Jason Snell, former lead editor for MacWorld, has published a piece looking back at the history and importance of Apple's transition to Mac OS X. Snell says the move to acquire the NeXTSTEP operating system and bring back Steve Jobs was 'an act of desperation' that fortunately turned out well for the company.
In a spectacularly humbling moment for Apple, the company began searching for a company from which it could buy or license an operating system or, at the least, use as the foundation of a new version of Mac OS. The company’s management, led by CEO Gil Amelio and CTO Ellen Hancock, clearly had come to the conclusion that Apple itself was incapable of building the next-generation Mac OS.
Though there were a lot of wild ideas thrown around (building Mac OS atop Microsoft’s Windows NT kernel and rebuilding the platform using Java were two of them), the two most obvious targets were small companies with operating systems that had the modern features Apple wanted most. Both were, perhaps unsurprisingly, being run by former Apple executives.

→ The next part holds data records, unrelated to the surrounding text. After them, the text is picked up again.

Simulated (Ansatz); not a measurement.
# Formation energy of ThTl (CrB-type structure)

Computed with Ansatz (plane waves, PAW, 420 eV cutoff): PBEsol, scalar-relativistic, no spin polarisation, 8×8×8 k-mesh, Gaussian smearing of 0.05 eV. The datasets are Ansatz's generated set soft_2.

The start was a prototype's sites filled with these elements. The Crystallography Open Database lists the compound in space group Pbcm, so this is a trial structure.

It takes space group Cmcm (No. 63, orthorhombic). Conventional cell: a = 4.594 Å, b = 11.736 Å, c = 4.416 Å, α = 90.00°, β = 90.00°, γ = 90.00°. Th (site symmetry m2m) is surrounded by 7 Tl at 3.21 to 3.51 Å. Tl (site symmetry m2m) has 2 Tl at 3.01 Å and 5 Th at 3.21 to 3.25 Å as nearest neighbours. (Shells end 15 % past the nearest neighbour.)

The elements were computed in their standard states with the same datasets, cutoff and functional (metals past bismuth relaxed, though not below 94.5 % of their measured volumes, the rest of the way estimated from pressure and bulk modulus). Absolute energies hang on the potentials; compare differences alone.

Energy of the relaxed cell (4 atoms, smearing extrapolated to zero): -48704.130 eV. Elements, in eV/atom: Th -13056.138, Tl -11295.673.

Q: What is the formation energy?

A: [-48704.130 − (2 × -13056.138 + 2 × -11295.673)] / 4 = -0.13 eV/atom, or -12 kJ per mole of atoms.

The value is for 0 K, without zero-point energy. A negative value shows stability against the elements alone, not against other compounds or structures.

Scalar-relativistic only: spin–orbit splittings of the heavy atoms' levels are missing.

The two companies considered were Be, Inc., run by Jean-Louis Gasseé, and NeXT, founded by Steve Jobs. In 1996, Apple acquired NeXT but it took over four years of development to turn NeXTSTEP into Mac OS X. Steve Jobs became an "advisor" to Apple, then board member, then the CEO that propelled the company to the one of the world's best.
Check out the full report at the link below...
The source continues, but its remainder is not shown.